# Math Help - Derivative Help

1. ## Derivative Help

Hi, Im a total newb at Calculus, Im only in Triginometry in my school, but Im trying to self-learn Calculus, and im having trouble understanding this concept of derivatives. I understand that it is the tangent of a line, and I also understand how to find them the long way using, $\frac{f(x+h) - f(x)}{h}$

But my question is, is there any shortcut to finding a derivative, like in the function $f(x) = x^n$ the derivative is simply $f^1(x) = nx^n-1$, but what do I do for the bigger ones such as $f(x) = x^2 + 2x$, is there any shortcut there? I already found the derivative of $f(x) = x^2 + 2x$ which is $\frac{x^2 + 2x}{-4x}$

So please tell me if you know any shortcuts to finding the derivatives of a function such as $f(x) = x^2 + 2x$. Thanks!

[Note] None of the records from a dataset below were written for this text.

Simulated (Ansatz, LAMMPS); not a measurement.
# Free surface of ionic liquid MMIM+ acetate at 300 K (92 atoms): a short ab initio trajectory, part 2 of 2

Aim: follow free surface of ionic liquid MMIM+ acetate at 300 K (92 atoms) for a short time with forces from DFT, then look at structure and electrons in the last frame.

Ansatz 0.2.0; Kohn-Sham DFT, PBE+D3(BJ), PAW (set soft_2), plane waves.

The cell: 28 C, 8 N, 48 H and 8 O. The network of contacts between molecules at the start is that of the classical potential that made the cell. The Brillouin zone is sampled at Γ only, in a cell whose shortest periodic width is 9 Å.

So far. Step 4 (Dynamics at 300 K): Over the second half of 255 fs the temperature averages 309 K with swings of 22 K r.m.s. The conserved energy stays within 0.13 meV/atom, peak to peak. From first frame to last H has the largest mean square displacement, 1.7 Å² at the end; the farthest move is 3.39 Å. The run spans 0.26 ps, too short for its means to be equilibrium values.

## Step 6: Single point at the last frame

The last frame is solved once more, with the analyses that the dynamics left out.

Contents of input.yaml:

P.S - Please dont use any big calculus words - im only in triginometry!

2. Originally Posted by gs.sh11
Hi, Im a total newb at Calculus, Im only in Triginometry in my school, but Im trying to self-learn Calculus, and im having trouble understanding this concept of derivatives. I understand that it is the tangent of a line, and I also understand how to find them the long way using, $\frac{f(x+h) - f(x)}{h}$

But my question is, is there any shortcut to finding a derivative, like in the function $f(x) = x^n$ the derivative is simply $f^1(x) = nx^n-1$, but what do I do for the bigger ones such as $f(x) = x^2 + 2x$, is there any shortcut there? I already found the derivative of $f(x) = x^2 + 2x$ which is $\frac{x^2 + 2x}{-4x}$

So please tell me if you know any shortcuts to finding the derivatives of a function such as $f(x) = x^2 + 2x$. Thanks!

P.S - Please dont use any big calculus words - im only in triginometry!
The derivative of $f(x) = x^2 + 2x$ is not what you said it was.

You said that you knew that $x^n$ differentiates to $nx^{n-1}$, and that's the only rule you need to know to differentiate the function you gave.

Because differentiation is a linear operator, you can break the function up into little parts, and differentiate them separately, and then add them back together at the end.

So first of all, find the derivative of $x^2$, which you know to be $2x$, then find the derivative of $2x$. Now, you can do that using the same rule because $x = x^1$. So the derivative of 2x is simply $2 \times (1 \times x ^{1 -1 }) = 2 \times x^0 = 2 \times 1 = 2$

So to conclude, the derivative of $x^2$ is $2x$, and the derivative of $2x$ is $2$, therefore, the derivative of $x^2 + 2x$ is $2x + 2$.

Doing it the 'long way', you should have this:

$\displaystyle f'(x) =\lim_{h \to 0} \frac{f(x+h) - f(x)}{h} = \lim_{h \to 0} \frac{(x+h)^2 + 2(x+h) - x^2 - 2x}{h}$

$= \lim_{h \to 0} \frac{x^2 + 2xh + h^2 + 2x +2h - x^2 - 2x }{h} = \lim_{h \to 0} \frac{ 2xh+ h^2+2h }{h}$

$= \lim_{h \to 0} 2x +h+2 = 2x + 2$

3. Thankyou very much!! I understand this now!